Hi Emmanuel,
sorry for replying so late.
emmanuel@engelhart.org schrieb:
Question 1:
From the change log I see that kiwix is using
a prominent search engine (Xapian) instead of the mechanism ZimReader/Writer are using. Is there an easy way to reuse an index produced by Kiwix on a different machines?
Yes although this is not trivial, the Xapian database is in your ~/.www.kiwix.org directory ([md5sum].index directory) You can copy it to every other profile/account/computer and like that Kiwix will be able to search trough a ZIM without running the indexing process. To reduce the size of the directory, you can also use "xapian-compact".
Good to know :-)
We know, they are a list of improvements to do to improve the current index management usability.
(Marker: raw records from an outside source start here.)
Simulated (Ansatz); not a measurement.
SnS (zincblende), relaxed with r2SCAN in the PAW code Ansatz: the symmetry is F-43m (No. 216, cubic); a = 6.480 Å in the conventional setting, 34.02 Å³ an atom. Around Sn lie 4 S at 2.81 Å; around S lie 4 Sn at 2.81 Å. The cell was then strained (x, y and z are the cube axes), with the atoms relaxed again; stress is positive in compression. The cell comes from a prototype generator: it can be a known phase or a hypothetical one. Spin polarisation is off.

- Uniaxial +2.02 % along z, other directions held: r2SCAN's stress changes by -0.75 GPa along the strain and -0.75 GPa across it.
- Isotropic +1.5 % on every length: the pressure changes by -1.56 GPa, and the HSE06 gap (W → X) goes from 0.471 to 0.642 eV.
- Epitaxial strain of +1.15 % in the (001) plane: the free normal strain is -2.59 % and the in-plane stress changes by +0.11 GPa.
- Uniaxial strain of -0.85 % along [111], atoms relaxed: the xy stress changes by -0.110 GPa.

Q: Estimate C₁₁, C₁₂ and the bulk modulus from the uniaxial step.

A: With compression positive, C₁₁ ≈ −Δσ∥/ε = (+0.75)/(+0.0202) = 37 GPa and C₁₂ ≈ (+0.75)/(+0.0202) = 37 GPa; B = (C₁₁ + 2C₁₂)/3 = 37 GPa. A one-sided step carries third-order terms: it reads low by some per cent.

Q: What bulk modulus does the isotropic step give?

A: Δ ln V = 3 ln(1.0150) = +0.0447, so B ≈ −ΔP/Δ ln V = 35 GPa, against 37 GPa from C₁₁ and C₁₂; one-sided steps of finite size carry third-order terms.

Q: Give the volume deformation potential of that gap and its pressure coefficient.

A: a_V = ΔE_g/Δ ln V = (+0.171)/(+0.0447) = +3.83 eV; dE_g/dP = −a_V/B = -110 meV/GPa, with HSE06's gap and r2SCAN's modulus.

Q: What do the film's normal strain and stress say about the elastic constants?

Question 2: Are there plans to enable Kiwix to read reusable indexes of the format released for ZimReader/ Writer?
I have nothing against to make Kiwix compatible with different search engine backends... but this is not a priority yet for me. I think I will do it in a middle far future, as soon as I have time for that or if for any reason a user really need that.
That's fair. I was just curious with respect to porting to arm or similar less capable architectures.
Question 3: Are there plans to enable Kiwix to produce such a reusable index.
Not sure to understand the question? Do you speak from the ZIM indexes ? In this case, cf. Question2 comment.
When integrating index search into kiwix you want to integrate index generation (indexer) as well. Did I get you right?
Since zimlib already does the index search and is an essential part of kiwix it might be a good compromise to first enable kiwix for searching a zim index, then in the "middle far future" integrate zim index generation as well. Just a thought!
Question 4: Wouldn't it be desirable to deliver reusable indexes together with zim-article-databases for all those people with less capable devices (mids, netbooks, phones) on the Kiwix site?
I do not believe having only one type of search engine is good at all: usages are multiple and for this reason with have different search engines. I think the ZIM format should not forced the user to make a choice.
Agreed! Open source is about choice - at least somtimes ;-).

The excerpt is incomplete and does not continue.